Just Say No to Amending Patent Claims in an IPR with Concurrent Litigation

January 4, 2018

Just Say No to Amending Patent Claims in an IPR with Concurrent Litigation

In Aqua Prods. Inc. v Matal, 872 F.3d 1290 (Fed. Cir 2017) the Federal Circuit made it much easier for a patentee to amend claims in an IPR. Before Aqua the burden was on the patentee to prove the amended claims were patentable. A burden the PTAB made almost impossible to meet. Aqua shifted the burden to the Petitioner to prove the amended claims were unpatentable. Theoretically this makes the amendment procedure more available to the patentee. However, for patents involved in both IPRs and concurrent district court litigation (about 80% of IPRs), amending claims is a recipe for disaster.

In district court litigation, the claims that proceed to trial must be “substantially” the same as the claims that existed in the patent on the date the complaint was filed. That is, the claim scope must be the same. In cases involving certificates of correction modifying the claims issuing after filing the complaint it is well-established that such certificates are not effective in the litigation if the correction is not apparent from the face of the patent. See H-W Tech., L.C. v Overstock.Com, Inc., 758 F.3d 1329, 1334 (Fed. Cir. 2014). In an IPR amendments distinguish over prior art, this will result in the complaint being dismissed with prejudice unless at least one original patent claim remains for trial. While a dismissal of the current claim with prejudice extinguishes the current claim, can the patentee assert the amended claims in the certificate against the original defendant?

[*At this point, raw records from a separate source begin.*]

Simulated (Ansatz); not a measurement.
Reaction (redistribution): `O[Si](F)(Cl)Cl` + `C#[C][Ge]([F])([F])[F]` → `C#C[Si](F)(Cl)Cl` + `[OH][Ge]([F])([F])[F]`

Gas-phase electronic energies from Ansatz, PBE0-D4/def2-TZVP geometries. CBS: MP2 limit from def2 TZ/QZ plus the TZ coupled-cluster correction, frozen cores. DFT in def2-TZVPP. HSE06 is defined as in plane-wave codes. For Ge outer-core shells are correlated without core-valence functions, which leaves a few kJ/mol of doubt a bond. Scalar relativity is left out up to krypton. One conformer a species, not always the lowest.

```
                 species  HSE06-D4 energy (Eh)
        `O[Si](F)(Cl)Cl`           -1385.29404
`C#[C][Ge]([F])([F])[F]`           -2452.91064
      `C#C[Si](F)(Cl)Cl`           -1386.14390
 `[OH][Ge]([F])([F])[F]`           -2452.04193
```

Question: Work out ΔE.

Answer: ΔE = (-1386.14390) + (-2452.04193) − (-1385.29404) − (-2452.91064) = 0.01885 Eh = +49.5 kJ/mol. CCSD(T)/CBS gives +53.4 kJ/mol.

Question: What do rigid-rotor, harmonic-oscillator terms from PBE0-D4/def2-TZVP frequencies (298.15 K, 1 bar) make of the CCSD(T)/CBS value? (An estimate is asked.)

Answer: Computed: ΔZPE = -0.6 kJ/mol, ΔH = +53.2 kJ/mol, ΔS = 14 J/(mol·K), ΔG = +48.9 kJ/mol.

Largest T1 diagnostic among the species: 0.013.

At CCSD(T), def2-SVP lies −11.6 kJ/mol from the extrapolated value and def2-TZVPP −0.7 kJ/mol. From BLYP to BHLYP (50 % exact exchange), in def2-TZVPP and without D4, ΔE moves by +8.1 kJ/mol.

Based on a Federal Circuit decision involving a reexamined patent, if the accused product is not modified from the one involved in the original litigation, the answer is no. Claim preclusion prevents a new litigation. Senju Pharm. Co v. Apotex Inc., 746 F.3d 1344 (Fed. Cir. 2014). Senju involved a reexamined patent where the district court invalidated the original claims. Senju filed an ex parte reexamination request along with an amendment narrowing the claims. The amended claims were patentable over the prior art applied by the district court in finding invalidity of the original claims. Senju then filed a second suit asserting that Apotex’s product would infringe the reexamined claims. The district court found issue preclusion. The Federal Circuit affirmed because the:

In this case we reach the same conclusion that the Aspex court did—claims that emerge from reexamination do not in and of themselves create a new cause of action that did not exist before. We reach this conclusion because a so-called “reexamined patent” is the original patent; it has just been examined another time as indicated in its reexamination certificate. Reexamination does not involve the filing of a new patent application nor the issuance of a new patent.
746 F.3d at 1352

The Court went on to say:

Whether it is possible that a reexamination could ever result in the issuance of new patent claims that were so materially different from the original patent claims as to create a new cause of action, but at the same time were sufficiently narrow so as not to violate the rule against reexamined claims being broader than the original claims, is a question about which we need not opine— that is not the case before us. We hold that, in the absence of a clear showing that such a material difference in fact exists in a disputed patentable reexamination claim, it can be assumed that the reexamined claims will be a subset of the original claims and that no new cause of action will be created. This applies whether the judgment in the original suit was based on invalidity of the claims or simply on non-infringement.
746 F.3d at 1353

Since the reexamined claims were patentable, this should have led to the presumption the claims were materially different from the original invalid claims. Judge O’Malley dissented noting that since the claims in the first suit were invalid, this meant "that Senju had no rights at all under these claims.” [Emphasis in original] Judge O’Malley further stated that if the reexamination did give Senju rights that did not exist in time for Senju to assert them in the first action, claim preclusion should not prevent them from being asserted in the new action, agreeing with Senju’s position.

Unfortunately, dissents are not the law. Until Senju is modified or overruled, in an IPR with concurrent district court litigation, one should assume that claim amendments cannot save the case against the current defendants.